In conclusion, the League of Legends game design, and in particular the method used to create the opposing teams of a match, strongly affects the matches’ outcomes. Each user has roughly the same probability of winning a match, which is largely independent from the strategy used by players. Marginal changes can be noticed thanks to our NTF analysis that would otherwise get lost in the aggregated statistical analysis if oblivious of the social and temporal behavioral dynamics. We suggest that players do not have enough incentives to change their natural behavior as they likely perceive themselves to achieve the same winning performances of players characterized by a different strategy. This explains the temporal activity patterns discovered by NTF and their continuous and almost constant activation over time.

The findings of the present work might benefit players and game companies alike. As for players, knowing the features that characterize them the most could help to identify better strategies or character that align more to their play-style, skills, and performance. For instance, if a player can be informed that s/he belongs to the group mostly characterized by number of kills, s/he might prefer to focus on champions with a focus on combat that better align to the player’s skills. Conversely, if a player belongs to the group of those better characterized by supporting roles, they may benefit from learning about their effectiveness and choose champions accordingly. Moreover, realizing how players’ performance evolves would constitute an incentive to the players to improve their strategies and focus their efforts on certain aspects of the game as opposed to others. For example, discovering that the number of deaths is the strongest indicator of one’s performance may encourage a player to try different strategies and improve their scores.

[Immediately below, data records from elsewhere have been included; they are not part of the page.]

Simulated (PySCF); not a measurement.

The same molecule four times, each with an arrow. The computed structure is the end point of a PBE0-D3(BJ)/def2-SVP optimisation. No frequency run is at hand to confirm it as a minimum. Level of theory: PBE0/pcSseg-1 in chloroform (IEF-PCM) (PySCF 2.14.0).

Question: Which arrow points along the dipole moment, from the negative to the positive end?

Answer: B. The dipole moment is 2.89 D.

Monitoring how players perform over time can provide useful insights for game developers aimed to improve engagement and game experience. For example, if a player changes his/her playing behavior and the performance in terms of actions decreases over time, this might be a signal that the player’s engagement in the game is diminishing: detecting these change-points in a timely manner may yield an opportunity to the game designers to intervene (for example by providing in-game digital incentives) to prevent the player to ultimately quit the game.

4.2. Related Work

Several facets of League of Legends, including players behaviors, expertise, and features have been already investigated [36,37]. Many works are focused on the analysis of League of Legends team composition. In [38], the authors analyze player behaviors by developing a framework based on unsupervised learning techniques to discover behavior clusters in the data. In particular, they try to learn the optimal team composition and demonstrate how the result of matches can be predicted on the basis of the features characterizing the team. In our work, we used the winning prediction task to determine the most informative features that characterize players’ behaviors.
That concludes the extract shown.